An initiative in Gainesville, Florida
that would have repealed the city's decade-old gay protections
ordinance has failed.
Voters in the college town (pop.
114,000) that prides itself on its diverse community rejected the
initiative by a wide margin. With 100% of precincts reporting, 58%
of voters disagreed with the initiative.
Gay rights opponents proposed
eliminating the city's protections for gay, lesbian, bisexual and
transgender people in January 2008 when city leaders added “gender
identity” to the list of classes protected under the law in the
areas of housing, employment and public accommodations.
Members of the Citizens for Good Public
Policy argued that the gender clause allows men to enter women's
restrooms, endangering women and children.
“To us public safety is the highest
public policy priority and the city left us no option but to do it
this way,” Mark Minck, the chair of Citizens for Good Public
Policy, the group behind the initiative, told The Gainesville Sun.
“This is a bill that begins to
confuse the gender differences between men and women to the point of
trying to allow men to use women's restrooms, and, of course, that
means sexual predators going after young children,” Tom Minnery,
senior vice president of public policy at Focus on the Family Action,
said in a radio message urging North Dakota voters to oppose a
similar measure.
But only 42% of voters on Tuesday were
swayed by that argument, giving gay activists operating in a state
with a long history of approving anti-gay initiatives a ray of
sunshine. (Floridians passed a gay marriage ban in November by a
large margin and Florida remains the only state that bans gay men and
lesbians from adopting.)
Minck, in a statement posted at the
group's website, said he “regrets the outcome [of the referendum]”
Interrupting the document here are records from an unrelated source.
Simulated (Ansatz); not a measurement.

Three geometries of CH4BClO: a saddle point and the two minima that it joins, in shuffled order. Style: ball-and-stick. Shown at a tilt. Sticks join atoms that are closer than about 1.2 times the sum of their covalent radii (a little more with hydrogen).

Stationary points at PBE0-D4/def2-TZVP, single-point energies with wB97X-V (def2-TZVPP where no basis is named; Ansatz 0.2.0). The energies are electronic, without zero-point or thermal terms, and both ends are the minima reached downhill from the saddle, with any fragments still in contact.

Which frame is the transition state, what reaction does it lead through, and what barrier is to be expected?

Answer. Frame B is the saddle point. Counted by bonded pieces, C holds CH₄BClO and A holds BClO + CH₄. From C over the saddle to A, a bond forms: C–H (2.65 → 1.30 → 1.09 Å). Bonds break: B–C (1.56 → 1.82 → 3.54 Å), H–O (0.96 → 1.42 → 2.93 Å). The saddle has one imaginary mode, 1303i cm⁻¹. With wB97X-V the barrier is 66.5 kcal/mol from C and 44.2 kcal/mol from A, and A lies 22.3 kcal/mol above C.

and “the fact that out-of-town money and influence played such a
major role in diverting attention away from the real issue of public
safety.” And called discrimination based on sexual orientation
“highly implausible” in Gainesville.
Alex Harper, a 21 year-old-old West
Palm Beach student, said he viewed the restroom issue as
“conservative propaganda.”
“Gainesville voters overwhelmingly
rejected a fear-based campaign of lies and misinformation and stood up
for protection from discrimination against lesbian, gay, bisexual and
transgender people,” said Shelbi Day, staff attorney for ACLU of
Florida's LGBT Advocacy Project, in a statement. “Voters sent a
clear message that the discrimination stops right here, right now.”